Intelligent, responsible investing is not terribly complicated, but it’s not as simple as many believe.
The undeniable fact is that most actively managed mutual funds fail to beat their respective benchmarks over any period. This is true of funds tracking Canadian indexes and those of other countries as well.
Some investors seize on this data and conclude the key to a successful investing experience is buying those funds that have outperformed in the past. The assumption is they will continue to do so in the future.
Before you decide to buy a fund with a great track record, consider this: There’s a significant possibility your chosen fund won’t even survive for five years or more. About 30% of Canadian mutual funds cease to exist, presumably due to less than stellar performance.
If your chosen fund is one of the survivors, with a record of beating its benchmark, how likely is it the fund manager will continue to generate market-beating returns?
An exhaustive study by Vanguard looked at the performance of 3,568 mutual funds for the ten years ended December 31, 2013. It compared the results of buying funds with above average three-year returns with buying and holding any fund.

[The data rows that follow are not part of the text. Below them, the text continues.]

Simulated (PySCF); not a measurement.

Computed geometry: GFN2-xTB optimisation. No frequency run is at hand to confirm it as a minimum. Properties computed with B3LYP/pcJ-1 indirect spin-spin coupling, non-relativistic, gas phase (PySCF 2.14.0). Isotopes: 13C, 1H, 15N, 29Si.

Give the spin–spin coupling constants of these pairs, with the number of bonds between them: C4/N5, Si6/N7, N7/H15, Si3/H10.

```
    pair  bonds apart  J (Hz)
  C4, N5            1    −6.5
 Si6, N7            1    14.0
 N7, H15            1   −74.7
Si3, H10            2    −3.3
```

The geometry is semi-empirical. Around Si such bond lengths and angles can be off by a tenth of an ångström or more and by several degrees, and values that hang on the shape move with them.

The buy and hold strategy was superior to a performance chasing strategy for every asset class. There’s an obvious lure to buying funds with a great track record. But there’s a reason for this legal disclaimer: Past performance is not necessarily indicative of future results. Investors who avoid the thrill of the chase have been rewarded with higher returns.
At the Danielson Group, we don’t chase returns. The evidence doesn’t support it.